Prof Ernst Worrell took part in the round-table discussion on Industry. With 35 years’ experience with Dutch and international companies, he can contribute to making industry more sustainable. “Rapid action is needed in terms of industrial energy consumption”, he argued. “Worldwide, we have a CO2 budget of 2,900 gigatonnes and we’ve already consumed 2,000 of that. The remaining 900 is the absolute maximum that we can emit and so every tonne we save really counts.”
The Netherlands has a unique industrial environment: we have a relatively large amount of heavy industry, thanks to cheap natural gas. But this is set to change as natural gas becomes more expensive. The industry of the future will look quite different. If we want to hold onto that industry, we will need to start offering cheap, renewable electricity. But the question is whether we can achieve that. So far, the Environmental Management Act has failed to deliver because enforcement appears to be ineffective. Worrell is concerned about that. He called for all opportunities to be seized: energy conservation, carbon capture and storage, hybrid systems and more. However, this will require a system analysis that has yet to be conducted. It will be up to the government to support this analysis.

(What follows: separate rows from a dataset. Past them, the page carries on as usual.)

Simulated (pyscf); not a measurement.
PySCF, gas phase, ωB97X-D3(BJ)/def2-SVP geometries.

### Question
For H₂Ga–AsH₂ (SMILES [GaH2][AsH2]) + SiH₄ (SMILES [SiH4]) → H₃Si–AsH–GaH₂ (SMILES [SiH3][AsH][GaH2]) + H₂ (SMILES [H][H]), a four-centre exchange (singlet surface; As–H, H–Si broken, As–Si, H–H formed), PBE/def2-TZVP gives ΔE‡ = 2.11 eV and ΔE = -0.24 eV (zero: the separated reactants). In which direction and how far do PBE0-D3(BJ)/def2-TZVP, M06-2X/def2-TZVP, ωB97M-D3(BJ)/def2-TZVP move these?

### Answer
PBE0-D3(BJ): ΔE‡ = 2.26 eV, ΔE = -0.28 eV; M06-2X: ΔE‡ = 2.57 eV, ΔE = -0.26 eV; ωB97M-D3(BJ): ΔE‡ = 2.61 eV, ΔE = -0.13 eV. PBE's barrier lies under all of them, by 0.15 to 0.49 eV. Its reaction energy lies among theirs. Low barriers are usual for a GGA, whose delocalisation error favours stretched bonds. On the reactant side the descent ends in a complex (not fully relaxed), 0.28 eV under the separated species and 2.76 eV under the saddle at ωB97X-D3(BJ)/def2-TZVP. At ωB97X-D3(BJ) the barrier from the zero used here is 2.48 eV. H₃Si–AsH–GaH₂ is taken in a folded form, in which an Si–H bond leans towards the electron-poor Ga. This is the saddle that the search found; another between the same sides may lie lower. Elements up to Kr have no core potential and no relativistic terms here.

Prof Hens Runhaar was a guest at the round-table discussion on Agriculture. He commented on the design of the climate agreement from the perspective of a public-administration specialist and two things sprang to his attention. First of all, in addition to reducing greenhouse gas emissions, agriculture is also focusing on other policy objectives, including biodiversity, circularity and the quality of the landscape. But Runhaar says the link between climate goals and other policy objectives is missing, with trade-offs as a risk. One solution could be to develop the climate agreement into policy-specific plans, in which measures are explicitly evaluated and prioritised in terms of their contribution to several policy objectives.
Secondly, not all measures can be equally applied in conventional agriculture. This creates the risk that the climate targets will not be achieved. Additional subsidies and new revenue models could help win farmers over. “My own research shows that farmers are willing to make sustainability improvements, but have only limited room for manoeuvre”, he explains. “Concrete agreements on emission reductions are seriously needed. Farmers also need concrete undertakings with regard to financial and other support from processors, traders, water boards, provinces, retailers and other actors. Finally, the sector must be offered clear prospects for the future.